Last week, Google announced that its Youtube service would default to using HTML5 video instead of Flash. Once upon a time, this would have been cause for celebration: after all, Flash is a proprietary technology owned by one company, a frequent source of critical vulnerabilities that expose hundreds of millions of Internet users to attacks on their computers and all that they protect, and Flash objects can only be reliably accessed via closed software, and not from free/open code that anyone can inspect.
A year ago, the largest video site on the net ditching Flash would have been a blow for Internet freedom. Today, it's a bitter reminder of how the three big commercial browser vendors—Apple, Microsoft and Google—Netflix, the BBC, and the World Wide Web Consortium sold the whole Internet out.
In spring 2013, the World Wide Web Consortium (W3C) abandoned its long-term role as the guardian of the open Web, and threw its support at the highest level behind EME, an attempt to standardize Flash-style locks on browsers. They did this after the big three commercial browser companies revealed that they had engaged in closed-door meetings with Netflix to create back-doors in their browsers to lock users out of their own computers while streaming video. The W3C agreed to work to standardize browsers that treat their owners as untrusted adversaries and take steps to countermand user-actions (like saving videos).
By mid-May, the Mozilla Foundation announced that it, too, would support the project of designing browsers that don't trust their users, stating that it feared that it would be shut out of Netflix videos if it didn't play along, and that it believed that without Netflix, it would lose users to the commercial browser world.
Both the W3C and Mozilla made similar "pragmatic" arguments for taking this controversial and divisive step—one that disappointed their own staffers as much as their supporters. Fundamentally, their argument went: "We are the good guys, and we will become irrelevant if we don't do this terrible thing, which will happen whether or not we play along. The Internet is a better place with us fighting for its users, even if we're selling them out here." In other words: "We have to destroy the village to save it."
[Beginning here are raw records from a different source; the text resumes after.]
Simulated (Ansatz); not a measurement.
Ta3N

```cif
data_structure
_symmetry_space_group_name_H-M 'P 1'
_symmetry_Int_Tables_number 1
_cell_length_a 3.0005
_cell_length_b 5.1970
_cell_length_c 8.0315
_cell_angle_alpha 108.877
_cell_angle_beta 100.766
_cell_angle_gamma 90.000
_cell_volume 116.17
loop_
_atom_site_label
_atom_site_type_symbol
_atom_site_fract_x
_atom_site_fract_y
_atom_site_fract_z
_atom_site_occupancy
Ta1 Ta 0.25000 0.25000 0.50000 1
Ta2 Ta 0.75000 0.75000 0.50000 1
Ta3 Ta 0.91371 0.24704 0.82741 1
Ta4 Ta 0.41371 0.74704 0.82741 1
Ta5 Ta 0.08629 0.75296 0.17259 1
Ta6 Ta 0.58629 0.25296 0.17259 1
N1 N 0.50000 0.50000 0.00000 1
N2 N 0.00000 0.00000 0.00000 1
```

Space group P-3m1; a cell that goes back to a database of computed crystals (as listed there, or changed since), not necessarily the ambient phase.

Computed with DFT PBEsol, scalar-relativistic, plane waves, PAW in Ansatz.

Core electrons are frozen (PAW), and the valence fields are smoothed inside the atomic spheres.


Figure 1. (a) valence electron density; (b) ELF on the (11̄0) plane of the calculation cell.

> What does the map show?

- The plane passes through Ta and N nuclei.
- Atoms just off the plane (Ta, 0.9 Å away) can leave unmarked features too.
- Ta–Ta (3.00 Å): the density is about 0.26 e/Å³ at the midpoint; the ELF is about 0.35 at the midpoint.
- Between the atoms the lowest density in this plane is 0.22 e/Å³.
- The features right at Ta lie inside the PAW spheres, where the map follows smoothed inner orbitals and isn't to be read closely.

Which brings us back to Youtube. Now, you can access all of Youtube videos without having to use Adobe's proprietary software, so long as your browser supports the W3C's version of Adobe's proprietary software. If you're using Firefox, you can access all of Youtube's videos without Flash, except that in some cases, you'll need their version of the W3C-standardized "Encrypted Media Extension"—which requires that you use proprietary software. From Adobe.
Meet the new boss, same as the old boss.